Python Integration

This guide details the internal architecture of Neuralyzer’s Python integration, explaining how the embedded interpreter works, how data is marshaled between C++ and Python, and how to extend the bindings.

Architecture Overview

The Python integration is built on three main components:

  1. PythonWidget (Qt UI):
    • Located in src/WhiskerToolbox/Python_Widget.
    • Handles the visual interface: Console, Editor, and Properties panel.
    • Manages the PythonEngine instance.
    • Connects UI signals (like “Run” button) to the engine’s execute() method.
  2. PythonEngine (Embedded Interpreter):
    • Located in src/python_bindings/PythonEngine.cpp.
    • Wraps pybind11::embed.
    • Manages the Python interpreter lifecycle (initialization, finalization).
    • Maintains the globals() dictionary to persist state across executions (REPL behavior).
    • Redirects sys.stdout and sys.stderr to C++ callbacks for display in the UI.
  3. PythonBridge (Data Marshalling):
    • Located in src/python_bindings/PythonBridge.cpp.
    • Acts as the bridge between the application’s DataManager and the Python environment.
    • Injects the dm proxy object into the Python namespace on startup.
    • Handles the conversion of C++ data types to Python objects and vice-versa.

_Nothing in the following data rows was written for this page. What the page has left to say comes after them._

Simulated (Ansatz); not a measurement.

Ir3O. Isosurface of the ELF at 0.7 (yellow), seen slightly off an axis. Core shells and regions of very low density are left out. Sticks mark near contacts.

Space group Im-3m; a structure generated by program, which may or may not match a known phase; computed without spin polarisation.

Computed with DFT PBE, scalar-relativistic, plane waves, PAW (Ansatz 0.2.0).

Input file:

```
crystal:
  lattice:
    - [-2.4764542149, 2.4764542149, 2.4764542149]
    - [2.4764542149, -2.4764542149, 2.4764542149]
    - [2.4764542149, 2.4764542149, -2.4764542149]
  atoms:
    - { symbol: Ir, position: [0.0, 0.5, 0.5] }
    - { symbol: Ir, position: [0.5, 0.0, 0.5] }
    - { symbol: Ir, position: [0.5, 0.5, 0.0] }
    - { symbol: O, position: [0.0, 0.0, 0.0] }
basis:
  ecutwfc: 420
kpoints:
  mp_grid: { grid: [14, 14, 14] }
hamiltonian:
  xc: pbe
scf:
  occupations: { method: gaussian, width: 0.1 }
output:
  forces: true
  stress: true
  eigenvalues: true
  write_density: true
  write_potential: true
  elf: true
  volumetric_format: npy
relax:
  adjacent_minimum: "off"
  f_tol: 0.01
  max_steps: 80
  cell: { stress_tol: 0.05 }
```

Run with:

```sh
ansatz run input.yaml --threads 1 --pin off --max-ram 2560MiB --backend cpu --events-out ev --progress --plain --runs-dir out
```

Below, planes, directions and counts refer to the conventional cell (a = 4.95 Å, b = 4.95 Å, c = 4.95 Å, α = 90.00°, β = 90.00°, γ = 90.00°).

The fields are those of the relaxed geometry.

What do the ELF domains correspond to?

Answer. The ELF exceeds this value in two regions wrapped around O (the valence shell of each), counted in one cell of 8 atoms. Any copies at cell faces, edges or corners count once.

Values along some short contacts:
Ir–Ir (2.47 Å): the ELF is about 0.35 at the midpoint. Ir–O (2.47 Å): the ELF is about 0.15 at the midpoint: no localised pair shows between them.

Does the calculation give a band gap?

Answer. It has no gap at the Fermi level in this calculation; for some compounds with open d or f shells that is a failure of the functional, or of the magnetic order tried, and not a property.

Bindings (whiskertoolbox_python)

The core of the integration is the whiskertoolbox_python PyBind11 module. This module exposes C++ classes to Python. It is embedded directly into the application binary, so there is no separate .pyd or .so file to deploy.

Source location: src/python_bindings/

Key Binding Files

  • bind_module.hpp: Forward declarations for binding functions.
  • bindings.cpp: The main PYBIND11_EMBEDDED_MODULE definition. Calls individual init functions.
  • numpy_utils.hpp: Helper functions for zero-copy NumPy array creation.
  • bind_datamanager.cpp: Binds the DataManager class and its methods.
  • bind_analog.cpp: Binds AnalogTimeSeries.
  • bind_point.cpp: Binds PointData and Point2D.
  • bind_tensor.cpp: Binds TensorData.

Data Types and Zero-Copy Strategy

To ensure high performance with large datasets (e.g., electrophysiology or high-speed video data), we prioritize zero-copy access where possible.

AnalogTimeSeries & TensorData

These types store data in contiguous memory blocks (std::vector or similar). We expose these buffers to Python as read-only NumPy arrays.

  • C++ Side: std::span<float const>
  • Python Side: numpy.ndarray (flags: WRITEABLE=False)

This allows users to use libraries like numpy and scipy directly on the data without the overhead of copying millions of samples.

Ragged Data (Points, Lines, Masks)

Data types that are “ragged” (variable number of elements per time point) are more difficult to map directly to NumPy. * Currently, these are exposed via std::vector copies (e.g., getAtTime(t) returns a list of objects). * Future optimization may involve creating custom iterators or structured NumPy arrays.

Extending the Bindings

To add a new data type to the Python environment:

  1. Create a Binding Function: Create a new source file (e.g., src/python_bindings/bind_mytype.cpp). Define a function void init_mytype(py::module_ & m). Use py::class_ to bind your C++ class.

    #include "MyType.hpp"
#include "bind_module.hpp" // for init_mytype declaration

void init_mytype(py::module_ & m) {
    py::class_<MyType, std::shared_ptr<MyType>>(m, "MyType")
        .def(py::init<>())
        .def("doSomething", &MyType::doSomething);
}

  2. Register the Module: Add the init_mytype(m); call to src/python_bindings/bindings.cpp.

  3. Update getDataVariant: Ensure DataManager::getDataVariant (in C++) and bind_datamanager.cpp (in bindings) can handle the new type.

    • In bind_datamanager.cpp, add a setData overload for your new type.
    • The getData method uses std::visit and should handle the new type automatically if it’s in the DataTypeVariant.

  4. Rebuild: Recompile the application. The new type will be available in the whiskertoolbox_python module.